ACTIVITY in Observations, Density, Physical Properties, Mixtures, Mixtures. Last updated October 15, 2019.


Summary

Students will be using three ingredients to create a liquid color-works mixture in a jar. This is a fun chemistry project to do with young elementary students around the 4th of July or New Year’s Eve to get the children excited about fireworks.

Grade Level

Elementary school

Objectives

By the end of this lesson, students should be able to

  • understand the following vocabulary terms: observation, prediction, outcome, dissolve, mixture and density.

Chemistry Topics

  • Observations
  • Mixtures
  • Density

Time

Teacher Preparation: 15 min

Lesson: 30 min

Materials Activity colorworksjar materials

  • Food coloring (various colors)
  • Warm water
  • Vegetable oil
  • Jars (plastic recommended) – enough for one per student group
  • Tablespoon measuring spoons
  • Dixie cups – enough for one per student group
  • Toothpicks – enough for one per student group

Safety

  • Be sure to caution students if using a glass jar. Plastic would be more conducive for this project, but if you are using glass be sure to have extra helping hands for each jar being used.
  • Students should wash their hands thoroughly at the end of the activity.
  • When students complete the lab, instruct them how to clean up their materials.

Teacher Notes

  • This lesson supports students’ understanding of different types of mixtures; students will observe that some liquids have the ability mix together, while others will not.
  • The food coloring will dissolve and spread evenly through water but it will not in the oil. When the food coloring is mixed in the oil, small colored droplets will be observed.
  • Because oil is less dense than water, students will observe the oil floating to the top of the water in the jar.
  • The food coloring drops will move through the oil, and when they are in the bottom portion of the oil, they mix with the water. The heavier colored drops will begin to fall to the bottom, creating many different colors in the jar.
  • Students will also be able to experiment with color mixing by utilizing food coloring that creates a new color. Red and blue make purple, etc.
  • The teacher should also encourage students to think about density. Once the lesson has been completed, the teacher will discuss again why the oil went to the top! This can be connected to real-world implications by discussing what happens when oil is spilled in the oceans, rivers, or lakes.
  • Small student groups or partners work best.
  • Teacher should ask for parent support as this lesson is fast paced.
  • Students who are at a higher level may be given a data table to collect information (sample is included).
  • Lower level students may be paired with another student for this lesson.
  • Complete the procedure as a class:
    1. Fill a jar ¾ of the way to the top with warm water.
    2. In a Dixie cup, add 3 tablespoons of oil and 4-5 drops of various colors of food coloring.
    3. Using a tooth pick stir the oil and food coloring mixture to break apart the color droplets so they form smaller ones.
    4. Carefully pour the oil and food coloring into the glass of warm water.
    5. Observe what happens with the colors, oil and water.

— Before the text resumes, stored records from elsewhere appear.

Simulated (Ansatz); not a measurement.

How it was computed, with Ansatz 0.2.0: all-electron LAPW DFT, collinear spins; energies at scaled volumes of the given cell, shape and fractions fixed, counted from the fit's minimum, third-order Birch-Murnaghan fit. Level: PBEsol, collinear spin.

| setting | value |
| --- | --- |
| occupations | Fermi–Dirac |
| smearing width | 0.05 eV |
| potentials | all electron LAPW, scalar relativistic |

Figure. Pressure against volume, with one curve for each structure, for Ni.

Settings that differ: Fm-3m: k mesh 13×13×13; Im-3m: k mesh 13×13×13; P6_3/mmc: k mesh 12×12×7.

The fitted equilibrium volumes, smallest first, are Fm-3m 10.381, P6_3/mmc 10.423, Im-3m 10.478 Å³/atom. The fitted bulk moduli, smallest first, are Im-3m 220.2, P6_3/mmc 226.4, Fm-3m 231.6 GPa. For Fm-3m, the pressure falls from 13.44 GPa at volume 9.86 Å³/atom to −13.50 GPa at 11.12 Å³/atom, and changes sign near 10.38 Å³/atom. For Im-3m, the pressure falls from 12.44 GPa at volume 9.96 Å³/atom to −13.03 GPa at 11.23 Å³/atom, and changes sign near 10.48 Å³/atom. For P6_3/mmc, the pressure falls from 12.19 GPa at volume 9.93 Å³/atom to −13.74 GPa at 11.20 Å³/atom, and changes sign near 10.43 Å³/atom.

Activity colorworksjar teachernotes1 Activity colorworksjar teachernotes2 Activity colorworksjar teachernotes3

  • When the lesson is over, cleanup should be handled quickly and carefully with adult assistance. Oil should not be poured down the sink!
  • After the activity:
    • Students will then be called to the carpet area. The teacher will reinforce the lesson and discuss the student’s observations, focusing on why the oil and water separated, and why the food coloring mixed with the water but not the oil. The teacher should ask what they think would happen if there was an oil spill in an ocean, lake or river. The students will discuss and generate answers while the teacher listens. The teacher will create a list on chart paper/white board about the implications of an oil spill in a large body of water.

For the Student

Lesson

Materials

  • Food coloring
  • Warm water
  • Vegetable oil
  • Jar
  • Tablespoon
  • Dixie cup
  • Toothpick

Safety

  • Wash your hands thoroughly at the end of the activity.
  • Follow your teacher’s instructions for how to clean up your materials.

Procedure

  1. Fill a jar ¾ of the way to the top with warm water.
  2. In a Dixie cup, add 3 tablespoons of oil and 4-5 drops of various colors of food coloring.
  3. Using a tooth pick stir the oil and food coloring mixture to break apart the color droplets so they form smaller ones.
  4. Carefully pour the oil and food coloring into the glass of warm water.
  5. Observe what happens with the colors, oil and water.
What did you observe when you first mixed the oil, food coloring and water together?
What did you observe after the oil, food coloring and water had been mixed together for a few minutes?